For her latest novel, Booker-shortlisted author Karen Joy Fowler has looked back into her native country’s history during the troubled years of the middle of the 19th century through the eyes of one of its most extraordinary families.

The patriarch of a veritable acting dynasty was Junius Brutus Booth, one of the foremost Shakespearean actors of his day and a character, in every sense of the word.

Like so many members of his family, the vegetarian humanist Booth lived up to the somewhat derogatory description of actors as rogues and vagabonds, addicted to alcohol, plaudits and the drug of performance.

Having started life on the English stage and struggling to win a commercial and artistic duel with Edmund Kean, he decamped for the New World, settling in and around the country’s second city at the time, Baltimore, Maryland.

Not only was the thespian leaving the English stage behind but by decamping with his dedicated, self-effacing wife and starting a family that would eventually number 10, though four died in infancy, Booth also left behind a scandal that came back to haunt him with highly publicised accusations of bigamy.

For the most part, the tale of the consistently unconventional Booth family is told through the eyes of three of those children, career spinster Rosalie a.k.a. “Poor Rose the invalid sister”, Edwin, a shy introvert who eventually became such a fine actor and impresario that he achieved fame and fortune as “America’s Hamlet”, and combative sister Asia, a real handful but always loving beneath the bluster.

In many ways, the second generation were all chips off the old block, mostly loving their drink, wasting money whenever it appeared but often able to make more thanks to their unique popular skills.

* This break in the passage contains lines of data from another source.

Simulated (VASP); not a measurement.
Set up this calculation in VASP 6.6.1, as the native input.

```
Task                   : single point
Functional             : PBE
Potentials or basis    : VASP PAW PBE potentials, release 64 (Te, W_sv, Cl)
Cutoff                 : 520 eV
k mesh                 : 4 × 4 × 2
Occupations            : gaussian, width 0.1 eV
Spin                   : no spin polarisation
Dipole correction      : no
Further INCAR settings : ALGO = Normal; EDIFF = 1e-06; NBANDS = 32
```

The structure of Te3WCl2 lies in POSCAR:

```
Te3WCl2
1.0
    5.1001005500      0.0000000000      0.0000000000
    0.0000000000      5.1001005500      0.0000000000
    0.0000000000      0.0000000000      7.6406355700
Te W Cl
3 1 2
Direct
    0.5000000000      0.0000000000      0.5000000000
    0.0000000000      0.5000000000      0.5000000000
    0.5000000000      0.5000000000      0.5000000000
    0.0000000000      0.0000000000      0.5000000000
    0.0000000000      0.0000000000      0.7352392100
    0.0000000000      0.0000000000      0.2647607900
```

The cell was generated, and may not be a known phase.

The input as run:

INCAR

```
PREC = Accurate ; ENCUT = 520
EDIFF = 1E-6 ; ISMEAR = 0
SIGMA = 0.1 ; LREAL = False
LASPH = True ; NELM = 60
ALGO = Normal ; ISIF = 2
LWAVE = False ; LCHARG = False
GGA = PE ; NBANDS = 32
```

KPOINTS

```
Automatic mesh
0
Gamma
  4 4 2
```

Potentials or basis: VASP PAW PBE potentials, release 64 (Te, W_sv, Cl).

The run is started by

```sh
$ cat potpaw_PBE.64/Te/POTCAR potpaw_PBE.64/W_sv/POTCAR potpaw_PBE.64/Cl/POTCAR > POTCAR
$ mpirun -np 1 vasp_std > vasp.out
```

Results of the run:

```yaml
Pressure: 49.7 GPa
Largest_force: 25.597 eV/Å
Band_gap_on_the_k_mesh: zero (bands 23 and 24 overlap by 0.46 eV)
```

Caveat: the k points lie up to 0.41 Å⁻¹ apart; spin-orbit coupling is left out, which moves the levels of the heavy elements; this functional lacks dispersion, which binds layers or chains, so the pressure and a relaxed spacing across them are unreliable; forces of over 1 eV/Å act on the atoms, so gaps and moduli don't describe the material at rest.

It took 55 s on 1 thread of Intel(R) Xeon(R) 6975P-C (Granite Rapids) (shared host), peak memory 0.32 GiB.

For them, theatre and particularly Shakespeare was a driving force, everyone throwing out Bardic quotes as casually as youngsters today might utter “likes” and “you knows”.

Although he is rarely the central focus, another son, Johnny, is constantly nipping at his siblings’ heels, desperate to become an actor even though he hasn’t the skills of father or several brothers, and enthusiastically throwing himself into every activity, including the beds of far too many women.

Karen Joy Fowler convincingly depicts the childhood adventures of the family members but at the same time keeps an eye on history in a country where slavery is causing dissension, generally by periodically focusing on the activities of an upcoming politician, Abraham Lincoln.

The slavery itself is brought down to a personal level by observation of those who work for the Booths, not slave owners themselves but still willing to utilise the services of those who are.

One doesn’t need to have detailed knowledge of American history to know that before the end of the story, Abraham Lincoln and John Wilkes Booth will take centre stage with devastating consequences for all involved.

Booth manages to combine its interests with great skill, depicting slavery and all of its horrors accurately, while also showing the political consequences as those in the Union tentatively seeking abolition, while south of what would become the Mason Dixon Line, many were willing to fight to the death for the right to own what they regarded as barely human labour.

We also get a rounded picture of life on the stage, through watching the trials, tribulations and successes of Junius Brutus Booth and a trio of sons, who tried their luck in his shadow with varying degrees of approbation.

Anyone with an interest in American history, family life 150 or so years ago or the stage should relish a book that brings all three together in a dramatic story that is both informative and enjoyable throughout.